Reading children's services is improving services for young people preparing to leave care and care leavers, Ofsted has found.
In the seventh monitoring visit since the local authority was judged inadequate in June 2016, inspectors found that young people aged 16 and 17 are carefully prepared during this transition period through closely planned joint work between social workers and leaving care advisers. This produces suitable, clear arrangements for young people after they turn 18.
"A strong intent to build trusting, constructive and continuous professional relationships with young people who have left care permeates the work of social workers and LCAs. Social workers and LCAs are guided by helpful and supportive advice and direction from front line managers," said the report.
During the visit, inspectors reviewed the progress made in the area of young people leaving care, focusing on the quality and impact of the support provided by social workers and leaving care advisers (LCAs).

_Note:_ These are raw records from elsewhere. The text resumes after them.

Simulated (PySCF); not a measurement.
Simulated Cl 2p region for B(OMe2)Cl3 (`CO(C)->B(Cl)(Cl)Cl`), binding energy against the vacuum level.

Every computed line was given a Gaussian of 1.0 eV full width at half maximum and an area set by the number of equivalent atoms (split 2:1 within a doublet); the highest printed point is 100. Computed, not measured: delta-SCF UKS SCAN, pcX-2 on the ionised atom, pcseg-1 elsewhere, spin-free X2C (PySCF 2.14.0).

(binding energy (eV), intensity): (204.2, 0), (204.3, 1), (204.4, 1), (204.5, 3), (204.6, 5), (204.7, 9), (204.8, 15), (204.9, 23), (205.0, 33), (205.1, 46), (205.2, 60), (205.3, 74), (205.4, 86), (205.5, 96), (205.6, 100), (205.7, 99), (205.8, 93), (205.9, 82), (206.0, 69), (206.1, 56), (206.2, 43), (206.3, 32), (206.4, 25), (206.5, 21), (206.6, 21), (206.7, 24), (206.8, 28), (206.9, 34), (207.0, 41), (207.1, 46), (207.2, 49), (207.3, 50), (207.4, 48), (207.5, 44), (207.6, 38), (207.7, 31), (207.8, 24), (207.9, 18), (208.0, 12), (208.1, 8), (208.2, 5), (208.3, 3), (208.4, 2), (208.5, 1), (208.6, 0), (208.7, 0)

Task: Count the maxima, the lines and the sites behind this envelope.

Based on the evidence gathered during this visit, young people leaving care receive better services than they did at the last inspection two years ago, said Ofsted. Senior and frontline managers, alongside social workers and LCAs, demonstrated that some effective measures have resulted in improved services for young people leaving care.
However, some recommendations from the 2016 inspection have taken too long to address, such as the distribution of detailed written information on young people’s entitlements and the overall offer provided by the service.
High LCA workloads, highlighted during an earlier monitoring visit, have not reduced. However, senior managers have recruited an additional three LCAs, who are scheduled to start their employment in the near future. This investment in additional posts is intended to reduce workloads to more manageable levels for a team of motivated and experienced LPAs. Workloads for four social workers, specialising in transition work with young people between 16 and 18 years of age, are reasonable.
The report highlighted that:
- Direct work with young people leaving care is a strength.
- Managers and LPAs know which young people are more vulnerable to greater risk, instability and chaos in their lives. Intense and frequent efforts are made to try and engage and divert young people who are involved in substance misuse or offending, or who are exposed to exploitation.
- Constructive partnership and multi-agency work is widely prevalent with youth offending services, the police, the virtual school, accommodation support workers, substance misuse workers and other organisations.
- Senior managers have worked methodically to improve the range and suitability and availability of accommodation for young people.
- Progress has been achieved in engaging more young people leaving care in meaningful education, employment and training opportunities.
- Young people who arrive as unaccompanied asylum seekers are carefully supported.
- Pathway planning for most young people is careful and thorough.
However, opportunities for young people to participate in and influence the provision and development of the services they receive are too limited. One young person spoken to by inspectors had been involved in recent interviews for senior management positions in the new children’s company, which he welcomed. Regular events and opportunities for care leavers to meet with senior managers are insufficient.
The quality of recorded management oversight is mixed, but all LCAs and social workers told inspectors that they feel well supported and guided in their direct work by managers who are easily available, knowledgeable and experienced. This is borne out in many thorough and evaluative case supervision records and written decisions seen during the visit: these provide clear and balanced actions for future direct work.
"A new permanent DCS took up his post shortly before this visit. He will go on to lead the newly formed independent children’s company, scheduled to become fully operational in the late autumn of 2018. The positive trend in the recruitment of more permanent team managers and social workers has been maintained since the last monitoring visit. His priority is to complete recruitment to a small number of senior management posts that remain vacant," the report concluded.